Former Bush administration speechwriter Christian Brose warns, however, that while “dropping the war talk may build support for the mission abroad, or at least make it more tolerable, but it may reduce support for it at home.”

Regardless of what we call it, to be successful in this conflict requires significant domestic spending and unprecedented, often controversial authorities, even by Obama’s standards, as he is learning. Mobilizing and maintaining public support for these commitments is in large part why the War on Terror was proclaimed in the first place. It served a real domestic purpose, and though some took that too far (see Giuliani, Rudy), advocates of a new name, or no name, for the War on Terror must recognize that we are making the case a tougher sell to the American people.

Exactly. Call me old fashioned, but I think vast and enduring overseas military commitments should be a “tough sell” to the American people. This isn’t to say that we shouldn’t ever undertake them, just that our leaders should be expected to make the case for them on the merits, in a way that recognizes the seriousness of the undertaking, and not try and sell them with apocalyptic half-truths.

As Zbigniew Brzezinski wrote in 2007 in a thorough evisceration of the Bush administration’s fear-mongering, “the damage these three words have done — a classic self-inflicted wound — is infinitely greater than any wild dreams entertained by the fanatical perpetrators of the 9/11 attacks when they were plotting against us in distant Afghan caves.”
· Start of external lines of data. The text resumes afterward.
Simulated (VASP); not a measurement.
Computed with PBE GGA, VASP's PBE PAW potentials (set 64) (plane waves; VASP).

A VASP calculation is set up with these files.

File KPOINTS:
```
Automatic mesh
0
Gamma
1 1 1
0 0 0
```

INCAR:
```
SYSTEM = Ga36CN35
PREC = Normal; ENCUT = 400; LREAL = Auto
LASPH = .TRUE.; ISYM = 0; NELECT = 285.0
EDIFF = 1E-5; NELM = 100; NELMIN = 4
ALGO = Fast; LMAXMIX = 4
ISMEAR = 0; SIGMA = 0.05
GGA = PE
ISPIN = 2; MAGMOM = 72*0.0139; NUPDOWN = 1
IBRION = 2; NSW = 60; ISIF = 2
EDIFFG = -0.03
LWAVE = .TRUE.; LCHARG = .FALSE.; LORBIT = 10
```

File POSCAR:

The vagueness of the phrase was deliberately (or instinctively) calculated by its sponsors. Constant reference to a “war on terror” did accomplish one major objective: It stimulated the emergence of a culture of fear. Fear obscures reason, intensifies emotions and makes it easier for demagogic politicians to mobilize the public on behalf of the policies they want to pursue. The war of choice in Iraq could never have gained the congressional support it got without the psychological linkage between the shock of 9/11 and the postulated existence of Iraqi weapons of mass destruction.

Brzezinski closed by asking “where is the U.S. leader ready to say, ‘Enough of this hysteria, stop this paranoia?’” By thus far eschewing the sort of imprecise bellicosity that characterized George W. Bush’s national security rhetoric, President Obama has shown that he may be that leader. It remains to be seen, however, whether he’ll take the important step of publicly disavowing the key framing device of his predecessor’s disastrous foreign policy.